It can be easily seen that the 10B term cancels itself out, hence the middle digit of the number you first thought of is irrelevant!
Your answer will be a three digit number, the first of which can legitimately be zero. Since A must be greater than C, and both must be between 0 and 9 inclusive, the ONLY possible results to the subtraction are:

• 099, 198, 297, 396, 495, 594, 693, 792 and 891
  (990 is not possible because A - C can never be 10).

Note that the middle digit is always 9, and that the first and last digits add up to 9. These are the first 9 terms of the 99 times table!
Therefore let's call our answer 100X + 90 + (9 - X).
The algebraic expression for the reverse of that number is given by

• 100(9 - X) + 90 + X

Adding these two values together gives us:

• (100X + 90 + (9 - X)) + (100(9 - X) + 90 + X)

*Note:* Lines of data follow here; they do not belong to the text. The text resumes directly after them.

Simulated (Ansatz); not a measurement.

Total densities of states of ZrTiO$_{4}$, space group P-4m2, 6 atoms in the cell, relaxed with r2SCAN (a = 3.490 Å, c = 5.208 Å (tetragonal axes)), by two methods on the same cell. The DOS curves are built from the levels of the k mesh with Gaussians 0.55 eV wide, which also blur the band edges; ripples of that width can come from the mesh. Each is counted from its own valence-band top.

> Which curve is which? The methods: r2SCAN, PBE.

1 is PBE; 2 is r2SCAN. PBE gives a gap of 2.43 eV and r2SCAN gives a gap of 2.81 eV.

which simplifies to (100X + 90 + 9 - X) + (900 - 100X + 90 + X).
The 100X and X terms cancel each other out, leaving us with:

• (90 + 9) + (900 + 90) = 1089

This one works by effectively taking the number of times you'd like to have chocolate a week, multiplying it by 100, adding in the current year, then subtracting the year of your birth. But it's done in a fairly obfuscated manner so you're not aware of what's going on until you work the maths out.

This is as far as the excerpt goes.